July 18, 2008
Iraqi Prime Minister Nouri al-Maliki’s call for a timetable on American troop withdrawals has touched off a dramatic change in the debate over the future U.S. engagement in Iraq – essentially, it marks a falling away of the fig-leaf rationales for the five-plus years of occupation
As these fig leaves drop to the ground, they are exposing raw geo-strategic objectives that were present in the original calculations of Republican foreign policy experts going back to the early 1990s, a desire for a firm U.S. foothold in the Middle East to protect the West's access to oil and to defend the state of Israel from, then, primarily its Arab enemies.
Those objectives were outlined in the Paul Wolfowitz-inspired Defense Strategy paper prepared in 1992 that argued in favor of an American version of the imperial British “East of Suez” concept of projecting power into this strategic region.

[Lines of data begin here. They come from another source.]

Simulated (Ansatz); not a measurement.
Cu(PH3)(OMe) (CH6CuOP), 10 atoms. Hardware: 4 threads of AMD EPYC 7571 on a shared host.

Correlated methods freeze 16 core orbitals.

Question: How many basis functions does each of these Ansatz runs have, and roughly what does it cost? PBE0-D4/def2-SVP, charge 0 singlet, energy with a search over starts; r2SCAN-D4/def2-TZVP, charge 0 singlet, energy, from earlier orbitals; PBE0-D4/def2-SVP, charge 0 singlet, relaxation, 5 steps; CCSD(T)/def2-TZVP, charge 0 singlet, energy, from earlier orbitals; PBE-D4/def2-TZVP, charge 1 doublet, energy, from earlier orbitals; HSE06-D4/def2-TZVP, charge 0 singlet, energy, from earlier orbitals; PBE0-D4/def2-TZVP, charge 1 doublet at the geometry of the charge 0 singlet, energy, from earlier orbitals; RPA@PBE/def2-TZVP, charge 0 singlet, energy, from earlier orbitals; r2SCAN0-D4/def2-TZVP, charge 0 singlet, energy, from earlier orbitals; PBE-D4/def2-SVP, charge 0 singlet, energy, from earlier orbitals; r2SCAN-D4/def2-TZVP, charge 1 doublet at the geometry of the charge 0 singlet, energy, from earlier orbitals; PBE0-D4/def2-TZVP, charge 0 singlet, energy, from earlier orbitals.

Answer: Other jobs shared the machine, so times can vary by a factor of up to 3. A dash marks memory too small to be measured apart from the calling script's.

Going “East of Suez” also made sense to Donald Rumsfeld and other political leaders who observed that once America’s Cold War role as the protector of Western Europe had ended, the U.S. needed a new mission in a new region to sustain its superpower status.
Furthermore, the United States had a refurbished and well-funded military machine, with a volunteer Army, which had come off a great victory in the Gulf War and a successful air war against Serbia in the 1990s.
““What good is it having the most powerful military in the world if you don’t use it?” Secretary of State Madeleine Albright reportedly asked Gen. Colin Powell during the Bosnian crisis.
All these ambitions, calculations and objectives relating specifically to the Middle East suddenly were achievable after the 9/11 attacks, but the Bush administration hid them behind other rationales – such as the goal of spreading democracy, the need to fight global terrorism or Islamo-facism, and the search for weapons of mass destruction.
Ironically, it required the decline in violence that followed the U.S. troop “surge,” coupled with bribes to Sunni tribes and the ethnic cleansing of mixed Baghdad neighborhoods, to create enough stability inside Iraq for the Maliki government to cross the political Rubicon and ask Washington to agree to a troop withdrawal timetable.
Maliki put this request on the table on July 7 when he observed that the long-term security accord that had been under discussion with Washington for months must include "a memorandum of understanding either for the departure of the forces or a timetable for their withdrawal."
The White House, the Pentagon and John McCain’s presidential campaign were caught off guard and fumbled their responses – in part because Maliki’s call for a timetable stripped away some of the more noble-sounding reasons for keeping U.S. troops in Iraq indefinitely, especially the defense of Iraqi sovereignty and the protection of its fledgling democracy.
Simultaneously, Maliki’s call for a withdrawal timetable played into the hands of Barack Obama because he long has advocated reducing the U.S. military presence to a residual force within 16 months of taking office.
Suddenly, Maliki was urging something similar, reflecting the nationalistic sentiments of many Iraqis who resent the presence of foreign troops on their land. Maliki’s position also was welcomed by many Americans tired of this open-ended, bloody war.
If Bush's “democracy” rationale meant anything, it presumably would include respecting the will of the Iraqi people and their elected leaders. How could Bush, McCain and other war supporters continue to tout that uplifting cause if they brushed aside what the Iraqis want?
Yet, as the “democracy” fig leaf was falling away, oil was soaring to $140 a barrel and Iran was showing defiance against international pressure to stop its nuclear enrichment program. Iran also conducted test launches of medium-range missiles that could reach Tel Aviv.
So, the Realpolitik rationales of extracting more Iraqi oil and countering Iran’s regional ambitions were growing more acute even as the notion of respecting the will of the Iraqi people – as well as the American public – was growing more tenuous.
TheEmpress,
P.S. It was clear to me all along, they wanted Americans to leave. Maliki was on the weak side, and could be bullied into saying what Mr. Bush, and Staff requested. But, it never was the will of the people, who dispised his weaknesses, and felt him a puppet.